Olegario Victor Andrade
Olegario Víctor Andrade (Alegrete, Río Grande do Sul, March 6, 1839 – Buenos Aires, Argentina, October 30, 1882) was an Argentine poet, journalist, and politician of Brazilian origin.
Biography
He was the son of Mariano Andrade, from Santa Fe, who served as justice of the peace, and Marta Burgos (from Entre Ríos). Due to political differences between his father and the government, they must leave Argentina for Brazil, where Olegario, the eldest of three brothers, was born. Shortly after being born, they return to Argentina, where they settle in Gualeguaychú, the city where he would spend all his childhood and youth. He was orphaned of father and mother at a very young age (1847) and took care of his two younger brothers, Wenceslao and Úrsula.
He studied at the Colegio de Concepción del Uruguay, Entre Ríos, where he showed a gift for literature and controversy.
In 1848, at the age of nine, Olegario aroused the attention of the Urquiza delegate, Colonel Rosendo María Fraga, at school due to his ability for literature. His impression leads him to strongly recommend him to the governor, who will immediately ensure the continuation of his studies.
He would be a classmate at the Colegio del Uruguay of great figures who would come to stand out in national political life: Onésimo Leguizamón, Julio Argentino Roca, Victorino de la Plaza, Benjamín Basualdo and Eduardo Wilde among others.
When he finished his official studies, he married the Uruguayan María Eloísa González Quiñones (1857), with whom he had five children: Agustina, considered the main poet from Entre Ríos of the 19th century, Eloísa, Mariano, Olegario and Lelia.
Urquiza, then governor of the province, offered him to travel to Europe to complete his training, along with Juan Bautista Alberdi, who was then minister of the Argentine Confederation. Andrade rejected the offer and dedicated himself to journalism in Entre Ríos.

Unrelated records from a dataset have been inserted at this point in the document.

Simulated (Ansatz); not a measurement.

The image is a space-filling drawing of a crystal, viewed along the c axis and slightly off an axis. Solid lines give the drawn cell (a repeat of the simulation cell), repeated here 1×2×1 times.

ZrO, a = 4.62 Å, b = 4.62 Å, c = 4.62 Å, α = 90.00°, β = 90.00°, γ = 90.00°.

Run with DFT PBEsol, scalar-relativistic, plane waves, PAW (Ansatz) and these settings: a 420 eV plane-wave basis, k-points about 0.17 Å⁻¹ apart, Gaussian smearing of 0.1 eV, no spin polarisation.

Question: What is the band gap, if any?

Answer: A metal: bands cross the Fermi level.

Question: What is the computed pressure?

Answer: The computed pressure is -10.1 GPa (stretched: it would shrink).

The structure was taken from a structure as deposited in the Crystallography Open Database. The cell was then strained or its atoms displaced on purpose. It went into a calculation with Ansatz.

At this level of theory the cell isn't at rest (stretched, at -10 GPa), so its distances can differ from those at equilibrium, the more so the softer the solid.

Since 1859 he stood out for his pen and at the age of 21 he was appointed personal secretary of the president of the Nation, Santiago Derqui. Around that same time he began writing columns supporting the federal cause in El Pueblo Entre Ríos , in Gualeguaychú; In 1864 he founded his own medium, El Porvenir, in which he vehemently criticized Buenos Aires politics and especially the Paraguayan War. In 1866 he published an intelligent pamphlet, titled The two policies: current considerations , where he explained the divergence between the interests of Buenos Aires and those of the interior of the country.
The following year, President Bartolomé Miter ordered the closure of El Porvenir, which motivated Andrade to move to Buenos Aires to publish in El Pueblo Argentino. He collaborated with Carlos Guido y Spano and Agustín de Vedia in the writing of La América , in support of Urquiza's presidential candidacy. He would later direct La Tribuna Nacional , in addition to teaching classical history at the Colegio Nacional in Buenos Aires. In 1878 he was elected national deputy and re-elected three years later.
He was a lyrical and epic poet, although he gave little to publication. His epic works addressed the same themes of national history that he had dealt with as a journalist. Possibly the best verses of him can be found in his works El nido de cóndores and Prometheus .
His remains are in the Recoleta Cemetery, and a bust of him is in the Garden of Poets in El Rosedal in Buenos Aires.
Works
- The nest of condors (1881)
- The lost harp
- Prometheus
- Atlantis
- San Martín (1878)
Essays
- The two policies (1886)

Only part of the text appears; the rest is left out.